Jordan Levy

Associate Professor of Anthropology

Office Location:Xavier Hall - Room 110

Status:On Sabbatical

  • Professional
  • Biography

Additional Titles/Roles

  • Peace Scholars Committee


  • Ph.D., Anthropology, University of Western Ontario
  • M.A., Anthropology, University of Western Ontario
  • B.A., Anthropology and Spanish, Eastern Washington University

Areas of Emphasis or Expertise

  • Political Anthropology
  • Ethnography of the State
  • Honduras
  • Latin America
  • Development Policies
  • International Labor Migration
  • Applied and Engaged Anthropology


IHON 258: Ethnographic Perspectives on State Formation, Fall 2017


Jordan is a sociocultural anthropologist with a research background focused on contemporary Honduras – its policies of governance since the 2009 military coup, and patterns of out-migration. At PLU he teaches a range of anthropology courses within and beyond his specialty, and wherever appropriate, aims to raise awareness about ongoing struggles for social justice in Central America. To this end, he has brought to PLU courses that explore how studies of Latin America have informed anthropological theory and praxis; the impact of free trade policies; what it means to study the state from an ethnographic perspective; and the various ways that international migrants in our contemporary globalized world build their lives between more than one nation-state.
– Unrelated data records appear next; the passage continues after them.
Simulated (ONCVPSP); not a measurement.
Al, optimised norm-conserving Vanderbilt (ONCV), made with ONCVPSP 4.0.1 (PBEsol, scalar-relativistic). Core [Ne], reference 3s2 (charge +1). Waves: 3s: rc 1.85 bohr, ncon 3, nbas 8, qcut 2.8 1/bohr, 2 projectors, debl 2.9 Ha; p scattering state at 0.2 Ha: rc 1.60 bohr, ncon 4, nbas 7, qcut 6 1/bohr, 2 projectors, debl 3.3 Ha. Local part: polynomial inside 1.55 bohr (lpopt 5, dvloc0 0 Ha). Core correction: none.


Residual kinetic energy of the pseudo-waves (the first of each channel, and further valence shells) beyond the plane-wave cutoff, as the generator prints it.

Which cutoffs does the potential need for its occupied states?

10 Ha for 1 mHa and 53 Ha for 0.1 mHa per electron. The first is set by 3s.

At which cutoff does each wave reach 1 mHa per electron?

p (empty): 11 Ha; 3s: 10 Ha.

Some of Jordan’s service endeavors at PLU that are most organically aligned with his research and teaching interests include inviting guest speakers and organizing public educational events around land tenure rights in post-coup Honduras, and understanding the localized relevance of the ‘caravan’ of migrants who are seeking political asylum in the US. He has served on the Global Education Committee, and the committee for the Global Studies major. He joins other faculty at PLU in aiming to support students who are negatively affected by current US immigration policies. Currently he is conducting a faculty-student collaborative ethnographic research project about the Salvadoran and Honduran migrant community in Washington State, focused on people’s livelihood strategies and their agency in choosing to remain in the Pacific Northwest amidst increasingly precarious political conditions.